Fast Tensors in Clojure – A Sneak Peek

dragandj · on Aug 26, 2019

Some more coordinates related to this post:

Open source software: https://github.com/uncomplicate

Books: https://aiprobook.com

Deep Learning for Programmers: An Interactive Tutorial with CUDA, OpenCL, MKL-DNN, Java, and Clojure

https://aiprobook.com/deep-learning-for-programmers/

Numerical Linear Algebra for Programmers: An Interactive Tutorial with GPU, CUDA, OpenCL, MKL, Java, and Clojure

https://aiprobook.com/numerical-linear-algebra-for-programme...

sansnomme · on Aug 26, 2019

Congrats on shipping! Are you going to be writing the JVM for Clojure people book you suggested before? Am really looking forward to it!

dragandj · on Aug 26, 2019

First I have to finish the ones that are in progress :)

jonahbenton · on Aug 26, 2019

Amazing, amazing work. Thank you.

fnordsensei · on Aug 26, 2019

I can recommend this episode of The REPL podcast, where the author talks about some of the whys, hows, and current state of data science in Clojure: https://www.therepl.net/episodes/25/

dkersten · on Aug 26, 2019

Dragan, thank you for your continued hard work (and your well written posts!) I haven’t got the time yet, but I’m very much looking forward to reading both your series of “deep learning from scratch” posts and your books.

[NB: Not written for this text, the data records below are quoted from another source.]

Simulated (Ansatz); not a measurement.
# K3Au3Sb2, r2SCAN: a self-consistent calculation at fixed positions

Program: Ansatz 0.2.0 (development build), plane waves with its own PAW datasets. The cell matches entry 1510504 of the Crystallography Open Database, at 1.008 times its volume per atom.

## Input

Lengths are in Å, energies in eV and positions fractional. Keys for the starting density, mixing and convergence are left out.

Scarbutt · on Aug 26, 2019

What's the pitch in using Clojure for data science instead of Python, production workloads?

thom · on Aug 26, 2019

You don't have the mature bindings to things like TensorFlow or Torch, you don't have good viz libraries, you don't have broad support for the types of analysis scipy allows, and beyond Weka and random stuff like XGBoost having Java bindings, you don't have access to a lot of different models.

That said, Clojure is _much_ better than both Python and R for data prep. You can build very nice, fast (parallel) pipelines with transducers etc, and stuff that seems like magic to tidyverse consumers in R is just everyday data transformation in Clojure. And despite the fact that Incanter more or less died, I still think the language would be a great fit for data science if the community was there, and Dragan's work really deserves that sort of attention. The foundations are already far superior to what's available in R and Python (e.g. you are doing stuff on the GPU on day one, you can do bayesian analyses in some cases thousands of times faster than Stan etc).

thom · on Aug 26, 2019

If you're downvoting me, tell me what I am getting wrong cos I do this stuff as part of my day job and I'm very much open to better workflows.

mumblemumble · on Aug 26, 2019

You don't need to sell me on Clojure being a nicer foundation than Python in most respects, but the thing I keep running afoul of when doing data science on any JVM language the performance hit from all the copying it takes to pump data back and forth across JNI.

The showdown that's more interesting to me is Clojure vs Julia, which is very nearly an acceptable Lisp, and also has a nicer interface to C libraries. And, IIRC, also the ability to interface directly with C++ libraries, without having to first wrap them in a C-compatible interface.

dragandj · on Aug 26, 2019

There is no copying back and forth across JNI, thus no particular performance hit there (in Uncomplicate libraries).

mumblemumble · on Aug 26, 2019

Well, there wouldn't be once data is already copied into Uncomplicate data structures. But surely you can't just pass a pointer to the guts of a Java array, and do have to copy data back and forth to get it into Uncomplicate data structures in the first place, don't you? Otherwise, how does the C/Fortran/whatever code deal with the fact that the JVM's garbage collector reserves the right to move data around?

dragandj · on Aug 26, 2019

Why would you pass a pointer (or the contents it points to) to the guts of a Java array? Neanderhal does not require Java arrays (although it supports transfer to/from arrays for convenience).

Please try Neanderthal; there are lots of getting starting resources. You can benchmark it yourself (very easy to do in Clojure) and see...

I assure you that the only copy you would need is the same one you need in C, C++, or any language: the one from the source of your data (IO such as database, network, scv string etc). And even this is not required if you initialize the vectors randomly (which is often the case).

marmaduke · on Aug 26, 2019

> you can do bayesian analyses in some cases thousands of times faster than Stan

What exactly does that mean? What sort of problem is taking 1e3x longer in Stan in C++ than a JVM language?

thom · on Aug 26, 2019

It's more C++ vs CUDA than C++ vs JVM.

iamcreasy · on Aug 28, 2019

> you are doing stuff on the GPU on day one, you can do bayesian analyses in some cases thousands of times faster than Stan etc

I am curious. Could you please elaborate on it a bit more? Thank you!

elwell · on Aug 26, 2019

Not a Clojure Data Scientist, but I would imagine a functional programming language would lend itself well to data consumption and transformation.